This originally appeared on my old blog, The Bastardized Version. Recently, especially after yesterday’s post where we narrowly averted a self-publishing kerfuffle, I’ve been thinking about why artists keep striving despite the odds and I went back to read it. And, I must say, I was actually moved by something I had written. It’s like somebody else wrote this piece.
I am a writer.
Strange to type that, but there it is. At varying points of my life – and even currently – I could make many similar statements:
I am a father.
I am a husband.
I am a musician.
I am a designer.
I am an artist.
All of these vocations (and responsibilities) are hard. Harder than most people who don’t do them – or don’t do them well – can believe. And success at any of those things is subjective, fleeting, and always up for review.
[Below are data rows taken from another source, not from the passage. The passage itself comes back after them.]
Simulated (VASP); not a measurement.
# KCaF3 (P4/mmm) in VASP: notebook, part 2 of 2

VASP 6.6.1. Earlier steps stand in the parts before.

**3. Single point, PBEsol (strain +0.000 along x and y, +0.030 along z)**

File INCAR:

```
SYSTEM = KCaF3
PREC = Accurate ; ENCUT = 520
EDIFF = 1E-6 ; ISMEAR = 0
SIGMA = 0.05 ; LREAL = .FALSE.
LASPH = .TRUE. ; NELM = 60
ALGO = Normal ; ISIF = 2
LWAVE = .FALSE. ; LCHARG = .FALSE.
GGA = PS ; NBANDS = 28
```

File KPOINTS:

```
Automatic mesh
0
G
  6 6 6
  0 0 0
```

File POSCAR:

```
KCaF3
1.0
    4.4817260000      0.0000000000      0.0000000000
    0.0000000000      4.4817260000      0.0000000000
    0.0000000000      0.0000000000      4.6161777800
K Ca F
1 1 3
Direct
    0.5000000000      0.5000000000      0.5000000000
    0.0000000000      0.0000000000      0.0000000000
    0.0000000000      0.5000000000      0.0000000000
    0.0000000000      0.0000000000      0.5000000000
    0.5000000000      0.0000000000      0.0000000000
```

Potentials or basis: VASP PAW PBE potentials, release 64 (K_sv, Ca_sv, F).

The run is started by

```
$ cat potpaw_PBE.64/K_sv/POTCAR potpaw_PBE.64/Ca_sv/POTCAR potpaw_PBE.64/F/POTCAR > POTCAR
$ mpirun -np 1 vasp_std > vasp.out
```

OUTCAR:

In the course of these human events, we fathers, husbands, musicians, designers, artists, and novelists have to ask ourselves why we keep doing it. Because it is fucking hard, a hard and thankless road for long stretches, miles upon miles, and many times during the journey it would be easier just to abandon the path and walk away.
But we don’t.
Writing just to get published seems like saying I listen to music just to keep myself from boredom. I sing to keep myself from suicide. The inner workings of writers – and most artists, though I’m just speaking for myself – are labyrinthine and convoluted, motivated by obscure forces, and writing just to get published doesn’t ring true, not for me.
So, why do I write, now that it’s not just to get published?
Is it for the money? Again, a year ago, I would’ve answered differently than I do today, because then money seemed like a bonus. THEM: “Hey, man, we want to publish your book, it’s fantastic, we love it. Oh, and I almost forgot, we’re gonna give you some money for it, too. How’s that sound?” ME: “Uh, freaking awesome! I’d just be happy to get published. But money too!?! Pinch me.”
But that was then.
Now, while I don’t write for the money, I’d be lying if I said I don’t have plans for every cent I earn writing. The money isn’t peanuts anymore, either. So, yes, I do write for the money. But not solely for the money.
Do I write for the glory? The renown? Ahahaha. Money and glory? You’ve got to be fucking kidding me, right? I write horror novels, fantasy novels. I write books for teens.
Example: I went to a movie premiere in Little Rock the other night and schmoozed with the editors from Oxford American, a magazine published here in Arkansas. When I told them I was a novelist, they were very interested in me. When I revealed I was a horror/fantasy author, noses suddenly became elevated. The managing editor said, “Oh.” Sniff. “We don’t cover that sort of… literature.” I had been drinking so I laughed it off, but I’d be lying if I said it didn’t hurt. (Turns out, the editor, Marc Smirnoff, was soon to be removed from his position due to some inappropriate harassment of the sexual stripe. Here’s the NYT article.)
So, no, I don’t write for the glory.
However, it is wonderful having novels on the way to publication from great houses and knowing that when they do come out, people will read them and know my name. The fame a writer has is infinitesimal compared even to some C or D list actor, but still, knowing that people are aware of you and your work is a great – and sometimes terrifying – feeling.
But I am no Ozymandias.
When I hear people saying, “I write because I can’t NOT write,” I want to smack them about the head and shoulders and edit their double negatives. Placing the desire and vocation of writing on the level of, say, breathing, is the same sort of reasoning twelve year old girls use to justify getting the newest skirt – they just HAD to.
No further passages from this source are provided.